Women Writers Exam 3
The Ever-Changing Intensity of Love
“The Maytrees” by Annie Dillard is a novel about the love and relationship between Lou and Toby Maytree over the course of their lives, as their son is born. and even as the intensity has faded from their love and Maytree loves another woman. Frida directed by Julie Taymor is a biopic about Frida Kahlo and her husband Diego Rivera and the trials and tribulations of their relationship and the intensity of their love in the stages of their lives. What these works share is a theme of love, relationships, and marriage. Ultimately the works suggest that love is eternal but not absolute. Meaning that to love somebody is to love them forever but the intensity of love waxes and wanes.

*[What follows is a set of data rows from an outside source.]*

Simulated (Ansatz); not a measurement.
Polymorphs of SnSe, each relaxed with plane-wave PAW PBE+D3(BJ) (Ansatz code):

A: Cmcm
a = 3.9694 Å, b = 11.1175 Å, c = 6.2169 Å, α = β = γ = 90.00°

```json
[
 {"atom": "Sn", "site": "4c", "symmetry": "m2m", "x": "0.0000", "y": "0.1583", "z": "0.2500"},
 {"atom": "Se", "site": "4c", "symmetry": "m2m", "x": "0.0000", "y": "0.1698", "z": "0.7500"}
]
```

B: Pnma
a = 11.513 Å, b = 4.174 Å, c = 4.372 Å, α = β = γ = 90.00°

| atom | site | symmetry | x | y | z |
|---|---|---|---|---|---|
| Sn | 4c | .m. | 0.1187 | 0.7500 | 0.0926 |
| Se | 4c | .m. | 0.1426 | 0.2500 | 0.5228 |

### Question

A large component of both works is marriage, the marriage between Frida and Diego and the marriage between Lou and Maytree. In both works the protagonists use marriage as the next logical step of being in love. In Frida, Diego and Frida marry because, as Diego says, “I think it's quite possible that we were born for each other.” (00:38:06) In “The Maytrees,” Lou and Maytree marry because they love being together. Maytree thinks, “Without her he already felt like one of two pieces of electrical tape pulled apart.” (pg. 9) Both works offer a counterpoint, those that do not believe in marriage, for example in “The Maytrees,” “(marriage is) a sort of friendship recognized by the police.” (pg. 9) But ultimately the protagonists marry. Why then, if marriage is a follow up to love, do both works feature such strained marriages? This is because marriage is absolute where love is not. When Maytree and Lou or Diego and Frida marry their love for each other is strong but does not remain that way. Maytree’s love for Lou falters in intensity, causing him to run off with Deary. Maytree could not maintain the level of love for Lou that their marriage required but he did still love her, imagining, “he might one day betray his Lou and their marriage he loved.” (pg. 77) When Diego and Frida live in different houses the intensity of their love had lessened since their marriage but they still loved each other, hence the bridge. Both couples have failing marriages as their love falters, despite this and despite Frida and Diego’s divorce, the couples ultimately come back together. Neither stopped loving the other, their love is eternal, but their love could not sustain the absolute quality of marriage, suggesting that love is not absolute.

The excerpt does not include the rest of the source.